What are typing patterns?

Typing patterns are the digital representation of a person’s unique typing behavior, similar to physical biometrics such as fingerprint recognition, facial recognition, and iris scanning. 

To generate a typing pattern, TypingDNA uses an array of different metrics, including press time, which is the duration that a key is pressed, and seek time, which is the duration between keystrokes. When people type on their keyboards, TypingDNA develops a string of parameters that determine individual attributes of the way they type. 


What are TypingDNA recorders?

Whenever you implement TypingDNA, you should start by integrating our typing pattern recorders. Make sure to go to TypingDNA’s GitHub repository and download the latest version of the recorder that works best for the technology you are using. 

Direct links:

Take a look at this tutorial we’ve made to find out how to record good typing patterns.

What forms a typing pattern?

Any typing pattern has a header and a body. The header is crucial for the accurate interpretation of the information found in the body of the typing pattern, which defines the way the user types. Type 1 & 2 (more information below) patterns share a similar structure:

The header of a typing pattern consists of general information, including device type, recorder version, text length, operating system, browser type, browser version, and browser language. It also includes text ID, ahashed value obtained from the data typed by the user used to verify whether they have previously saved other typing patterns for the same text without knowing what the user has actually typed.

The body of the typing pattern allows us to go into more detail about how the user types: the time between two keypresses, how long they hold a key down, keyboard input (whether the keyboard is touch-based, physical, or a combination of both), and keyboard type (internal, external, or mixed).

Find out more in the API documentation.

How does a typing pattern differ on mobile?

For mobile, typing patterns also include data gathered on each keypress from the gyroscope and accelerometer, including acceleration, rotation, pitch, and roll, all of which help increase the accuracy of authentication.

Learn more about the TypingDNA mobile integration process.

Types of typing patterns

Sametext pattern (type 1) is dedicated to same-text authentication and should be used whenever you want the user to type the same text they typed for enrollment each time they authenticate. For example, it can be used for login authentication, as the user types the same email and password every time they sign in. First and last names, credit card numbers, and short identical phrases are other examples of texts that can be used for same-text authentication.

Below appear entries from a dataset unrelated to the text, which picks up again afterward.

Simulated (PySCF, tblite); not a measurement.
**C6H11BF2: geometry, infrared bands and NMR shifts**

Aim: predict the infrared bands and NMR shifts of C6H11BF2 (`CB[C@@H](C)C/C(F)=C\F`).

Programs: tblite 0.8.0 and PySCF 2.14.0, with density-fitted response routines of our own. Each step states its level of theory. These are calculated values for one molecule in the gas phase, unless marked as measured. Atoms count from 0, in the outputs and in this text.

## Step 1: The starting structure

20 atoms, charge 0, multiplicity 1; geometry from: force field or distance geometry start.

Anytext pattern (type 0) is used when you want your users to authenticate on a different text than the one they used for enrollment. For example, you can use this typing pattern to authenticate users when they compose emails, write documents, and have a text-based conversation.

Extended typing pattern (type 2) includes detailed information about the text a user types, including the string itself.

Learn more about the types of typing patterns.

What is the typing pattern viewer and how can I use it?

As every typing pattern is unique, our API returns an error when you use the same typing pattern twice. If you want to test your solution and need some typing patterns generated, you can use the type-to-output tool located on the typing pattern viewer page.